Evangelion is a work that leaves itself open to interpretation, for only through interpretation is one able to glean some of its most rewarding aspects. The involvement of religion is one of these.
It is impossible to watch Eva and overlook the presence of some form of underlying religious rhythm. From the very opening credits, this is made clear to the audience. The first image we see is that of the ancient symbol for Lucifer. As it fades away into the distance, it is replaced by the representation of the Tree of Life. Moments later, after we have seen forms of the two primary antiheroes, Shinji and Misato, the ancient emblem of the Kabbalah, another form of the Tree of Life, scrolls over the screen. Of course, one must recognize both the symbols and their relationship to what follows if one is to make any connection between them and the series.
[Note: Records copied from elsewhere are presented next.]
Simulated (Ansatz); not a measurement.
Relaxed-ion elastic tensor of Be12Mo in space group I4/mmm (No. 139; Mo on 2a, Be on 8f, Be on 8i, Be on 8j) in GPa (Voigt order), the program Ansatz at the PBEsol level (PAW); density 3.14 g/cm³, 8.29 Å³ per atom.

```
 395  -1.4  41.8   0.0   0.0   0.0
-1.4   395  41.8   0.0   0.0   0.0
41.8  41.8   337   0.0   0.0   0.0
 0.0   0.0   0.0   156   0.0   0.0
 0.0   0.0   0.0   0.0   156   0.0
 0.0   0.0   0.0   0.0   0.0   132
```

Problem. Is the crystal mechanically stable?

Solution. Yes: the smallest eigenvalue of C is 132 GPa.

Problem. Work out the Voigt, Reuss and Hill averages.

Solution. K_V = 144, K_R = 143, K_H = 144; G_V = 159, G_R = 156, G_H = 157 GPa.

Lucifer, as is common knowledge in the Judeo-Christian paradigm, is the Angel who rebelled against God and was forced out of Heaven by God's seven Archangels, and fell to become the lord and master of Hell. If one looks closely at Lucifer's emblem, one can see that the center is the very face of many of Evangelion's Angels. Some believe this is a sign that perhaps the Angels within Eva are from Hell, rather than Heaven-sent. It is rather the case that it establishes the Angels as truly originating from Heaven because if Lucifer, once an Angel, also wore this mask, then would not his fellow Angels perhaps also carry this marking?
Within Evangelion, the Japanese word that is interpreted as "Angel" is "shito." While this may be translated as "Angel," perhaps a closer definition is "apostle" or "disciple." This makes an equally strong connection with Western religions: the names given the Angels are derivations of some of the twelve Apostles and seven Archangels. For example, Gaghiel, the sixth Angel to attack, is certainly derived from Gabriel, an Archangel. When one stops to think that the names of the Angels are in katakana, and therefore foreign words in Japanese and subject to slight change in pronunciation in order to be assimilated, the leap between names is made all the easier.
Now that they have been named and recognized, why then are there seventeen Angels represented instead of the full count of Apostles and Archangels? The seventeen ordeals spring from the Dead Sea Scrolls. These convoluted prophecies do speak of seventeen trials that mankind must endure and overcome in order to gain eternal salvation as a whole. Each trial is to occur in progression, one at a time, with each being more difficult than the previous. This then explains why the Angels do not attack Tokyo-3 en masse, and also why each becomes more difficult to defeat then the prior one. Each must be defeated in a different manner, and new lessons are learned after each battle is won. The Scrolls themselves are mentioned many times by both the leaders of Nerv and by Keel Lorenz, the leader of Seele, and its predictions are at the heart of this name-dropping.
The Dead Sea Scrolls are the most overtly referenced religious materials, but they are not the only religious work referenced. The second form of the Tree of Life shown in the introduction is from the Book of Splendor, or in its original Hebrew, Zohar. The Zohar is the text which most fully articulates Kabbalah, or "received tradition." This tradition is a form of Jewish mysticism, encompassing the concepts of the golem, the migration of souls, and the ideologies of mankind's creation.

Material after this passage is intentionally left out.